SPN Frequently Asked Questions

Can you convert between SPNs and graphical models?

Yes, any graphical model can be represented by an SPN. The naive approach is to create a root sum node with a child product node over the factors for each possible joint state of the variables. A better way is to construct a junction tree from the graphical model and then translate this to an SPN.

The benefit of SPNs is not that they somehow make existing GMs tractable; if a graphical model requires approximate inference, then it will translate to a very large SPN.

What's special about SPNs is that they can perform fast inference on high-treewidth dependencies. These high-treewidth SPNs cannot be represented by GMs. The following diagram may be helpful:

Compactly-representable probability distributions:

How do you create an SPN from a junction tree?

If R is the root of the junction tree, run BuildSPN(R, {})
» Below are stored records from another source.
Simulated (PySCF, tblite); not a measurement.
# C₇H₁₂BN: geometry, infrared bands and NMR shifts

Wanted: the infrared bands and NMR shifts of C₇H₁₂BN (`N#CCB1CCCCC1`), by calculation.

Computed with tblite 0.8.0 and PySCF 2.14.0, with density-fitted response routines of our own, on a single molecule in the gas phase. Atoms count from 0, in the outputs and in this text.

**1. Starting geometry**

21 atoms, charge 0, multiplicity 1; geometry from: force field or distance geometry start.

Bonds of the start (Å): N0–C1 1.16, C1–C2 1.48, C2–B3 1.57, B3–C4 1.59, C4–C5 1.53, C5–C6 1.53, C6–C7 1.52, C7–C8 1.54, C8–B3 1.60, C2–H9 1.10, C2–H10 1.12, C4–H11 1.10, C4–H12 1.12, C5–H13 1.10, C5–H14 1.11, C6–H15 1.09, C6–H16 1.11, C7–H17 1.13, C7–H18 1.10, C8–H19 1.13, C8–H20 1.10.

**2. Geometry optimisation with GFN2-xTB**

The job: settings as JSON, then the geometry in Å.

BuildSPN(Cluster C, Evidence e):
    If key (C, e) exists in M, return M(C, e)
    Create sum node S
    For each joint state x of variables X = (Va(C) \ e):
        Create product node P
        For each variable setting v in x:
            Create univariate distribution with mass on v as child of P
        Set w to be the product of all factors in C with state (xe)
        For each child C' of C:
	    Add BuildSPN(C', (xe) ∩ Sepset(C, C')) as child of P
        Add P as child of S with edge-weight w
    Store (C, e) → S in map M
    Return S

Va(C) denotes the variables in cluster C
M is a map that caches solutions.
    Key is cluster-evidence pair, and value is an SPN node.
Sepset(C,C') is the set of variables in the sepset between clusters C and C'.
Bold denotes a vector.
If you convert a graphical model to an SPN, is it just a single product layer that computes the product of all the factors?

No. There is a big difference between the product-of-factors description of a GM and the graph of computations in an SPN. An SPN represents all possible inference queries (computable in linear time) whereas the factorization of a GM only tells us the (unnormalized) probability of a complete state. To perform inference on a graphical model, we put an outer summation around the product-of-factors. With most graphical models, we can "push" the summation of certain variables to cover a smaller set of factors. This means that a corresponding SPN will not be "flat" (root sum over a product of factors for each variable state) and will have multiple layers that leverage the distributive law. While there are some intractable GMs that would translate to flat or otherwise unwieldy SPNs, this is just a reflection of the computations required to perform inference on a model described by conditional independencies.

Are SPNs just trees?

No; in general they are directed acyclic graphs. See the experiments in Poon & Domingos 2011 for an example architecture.

What are the drawbacks of tree-structured SPNs? Are they similar to tree-structured graphical models?

A tree-structured SPN has the same representational power as an SPN that is a DAG. The advantage of a DAG SPN is that it reuses computation, which requires fewer nodes and results in faster inference. A tree-structured SPN can represent high-treewidth dependencies that would result in a complete clique if converted to a GM. A tree-structured GM is limited to representing low-treewidth dependencies.

Can SPNs represent convolution?

Yes, you can use weight-tying for nodes at different locations. See the experimental architecture in Gens & Domingos 2012.

What are the drawbacks of SPNs?

It takes more effort to hand-design local independencies than global independencies. This would appear to give graphical models (GMs) an advantage, but the simplicity of a graph of variables belies the true inference and learning cost. This has motivated several papers on learning the structure of SPNs from data. Not only do these papers show that automatically-learned SPN structure performs better than hand-designed SPNs [Dennis & Ventura 2012 ] but also that the resulting SPNs are more accurate and orders of magnitude faster at inference when compared to learned Graphical Models [Gens & Domingos 2013].